Wednesday, December 7, 2011

Life In La Paz

la paz boat sculpture
11/11/11 – 11/28/11 La Paz: The name La Paz means “Peace”, and for a city of 215,000 people, it manages to convey an atmosphere of the quiet and simplicity of a much smaller place. The malecon, that long beautiful walk along the waterfront with its many statues and works of art was the picturesque setting for all the early morning walks that Gina, Sydney and I took. We joined locals at a simple little makeshift  malecon gym with slant boards and parallel bars, and were greeted warmly by another group of locals practicing their Tai Chi. Our days quickly fell into a routine of boat chores in the mornings and relaxation in the afternoons when the temperature climbed and the motivation plummeted.

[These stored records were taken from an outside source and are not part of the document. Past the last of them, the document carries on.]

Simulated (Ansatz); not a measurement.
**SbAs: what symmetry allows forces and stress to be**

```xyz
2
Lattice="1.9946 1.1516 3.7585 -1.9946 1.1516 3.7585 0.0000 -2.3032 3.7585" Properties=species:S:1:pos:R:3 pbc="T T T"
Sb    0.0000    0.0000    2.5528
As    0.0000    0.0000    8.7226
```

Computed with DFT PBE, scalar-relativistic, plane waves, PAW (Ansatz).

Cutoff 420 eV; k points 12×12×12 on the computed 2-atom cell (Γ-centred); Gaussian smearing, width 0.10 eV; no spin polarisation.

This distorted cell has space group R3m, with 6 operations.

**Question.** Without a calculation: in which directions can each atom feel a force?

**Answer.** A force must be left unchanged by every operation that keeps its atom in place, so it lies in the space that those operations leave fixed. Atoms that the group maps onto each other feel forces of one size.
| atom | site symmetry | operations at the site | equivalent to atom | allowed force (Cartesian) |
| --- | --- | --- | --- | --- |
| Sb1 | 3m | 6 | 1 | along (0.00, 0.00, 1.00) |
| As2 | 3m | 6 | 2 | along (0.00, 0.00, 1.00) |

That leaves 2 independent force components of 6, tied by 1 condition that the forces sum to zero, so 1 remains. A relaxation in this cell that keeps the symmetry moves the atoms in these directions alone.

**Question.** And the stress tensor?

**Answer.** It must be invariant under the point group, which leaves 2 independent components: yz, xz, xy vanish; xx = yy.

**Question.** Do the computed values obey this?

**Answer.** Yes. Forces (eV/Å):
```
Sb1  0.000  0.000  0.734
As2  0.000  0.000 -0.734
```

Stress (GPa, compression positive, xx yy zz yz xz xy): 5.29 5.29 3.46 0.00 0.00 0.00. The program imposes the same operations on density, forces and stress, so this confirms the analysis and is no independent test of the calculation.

La Paz has a remarkable cruisers network where information about services, equipment, and all things related to boating are readily available. The morning VHF net provides weather, news about coming events and activities, and a forum for questions and answers. Our hats are off to those who provide this great resource.

Terry and I were able to get a replacement for the dinghy prop the first full day we were there. It was  quite a process to communicate to the ladies in the Yamaha shop what were looking for, but after many pesos and much laughter we emerged with our prop.

We also managed to disengage ourselves from all the red tape that is required to get Mexican cell phone service, with our sanity mostly intact. I never thought I’d miss AT&T.

We walked and walked and walked, exploring, looking for markets and restaurants and interesting things to see. We struggled to find the best places for provisions, hoping to find farmer’s markets, but were mostly disappointed. Then we were just as amazed to find a store something like a Fred Meyer, except that they had people singing over the public address system (blue light specials maybe!?) and a meat department in which none of the labels made sense to us.

Mostly what we did in La Paz was learn all about what it means to be cruisers in Mexico. Here are just a few of things covered in the curriculum in lovely La Paz:
*  We learned that in Mexico you must must must carry small bills, lots of them, or ‘cambio’ becomes a problem.
* We learned that to take a dinghy into town in early evening when dark clouds are rolling in and winds are piping up means a long dark, rainy and rough dinghy ride home later on, and that it’s sometimes best to just take a cab.
*We learned that occasionally we are  kinda stupid (see above).
* We learned you no sooner get one problem solved (dinghy prop), then others pop up—a fried battery charger and heads needing new joker valves.
* We learned about what I call the Gringo Parcel Express, the underground railroad of sorts in which cruisers and friends and family traveling to and from Mexico are obliged to transport all manner of goods, equipment  and ‘stuff’ to and from the States for cruisers.
* We learned that we are fortunate to have a Gringo friend willing  to  be our packhorse in the Gringo Parcel Express and bring us a new battery charger. Thanks Lawnboy!
*  We learned to love the Arrachera at Rancho Viejo, and the hamburgers, cheap drinks and wacky atmosphere at The Shack.
* We learned that miracles do happen when Gina located an actual ham for part of our Thanksgiving menu.
* We learned once again how blessed we are to have these particular friends to share another Thanksgiving, and that cooking Thanksgiving dinner with all the trimmings in Mexico is one hot and sweaty affair.
* We learned that we need to remember next time to take a picture of the feast on our Thanksgiving table (duh)
* We learned that La Paz is indeed a city of Peace and that its people are warm and kind.